The Ministry of Justice will pursue a banded structure for probate fees, which caused uproar early last year and was put on hold before the general election.
The proposals, which many thought had been shelved, have been heavily criticised on the basis they could cost inheritors thousands of pounds.
The current probate system sees a flat fee of £215 paid for all estates of more than £5,000 (or £155 for those applying through a solicitor), but the MOJ said last year it planned to replace this with tiered charges ranging from £300 to £20,000, depending on the value of the estate before inheritance tax.
The MOJ ultimately shelved the plans because it concluded there was no time to pass the necessary legislation before the UK went to the polls in 2017.
The announcement the plans would be revisted, published yesterday evening (5 October), revealed few details but specifed fees would never be more than 0.5 per cent of the value of the estate.

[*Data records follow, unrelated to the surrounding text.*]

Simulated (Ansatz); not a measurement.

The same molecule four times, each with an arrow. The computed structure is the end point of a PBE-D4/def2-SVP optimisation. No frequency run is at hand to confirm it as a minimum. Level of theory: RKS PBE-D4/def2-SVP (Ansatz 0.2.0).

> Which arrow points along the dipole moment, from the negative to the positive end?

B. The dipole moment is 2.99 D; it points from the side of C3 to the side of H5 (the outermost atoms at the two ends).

But Rachael Griffin, tax and financial planning expert at Quilter, said this percentage could still see those inheriting a large estate hit with "extortionate fees" because historically high property values meant a large number could fall into a top band.
Even at 0.5 per cent, fees on a £250,000 estate would be £1,250 - nearly six times more than the current level.
The latest figures from HM Revenue & Customs showed the rising value of assets such as property meant estates were growing and inheritance tax receipts reached £5.2bn in 2017/18, the highest level since the current system was introduced in 1986.
Ms Griffin said that although the announcement guaranteed the money raised would be spent on running the courts and tribunal service, it was of cold comfort to those hit by large bills.
She said: "Despite the reassurances it’s hard not to see this as a stealth tax on those who already pay inheritance tax. Easing the burden on lower estates and lifting 25,000 annually out of probate is admirable, but it still means for others they will face a steep fee during an emotional and challenging time."
Ms Griffin said the changes would add further complexity to estate planning.
She said: "Using trusts can help reduce the value of an estate for inheritance tax purposes, meaning a lower charge will apply. People concerned about how beneficiaries will pay the probate fees could leave sufficient funds in a life insurance policy, and provided the policy is written in trust, it can be accessed immediately on death, without the need for probate."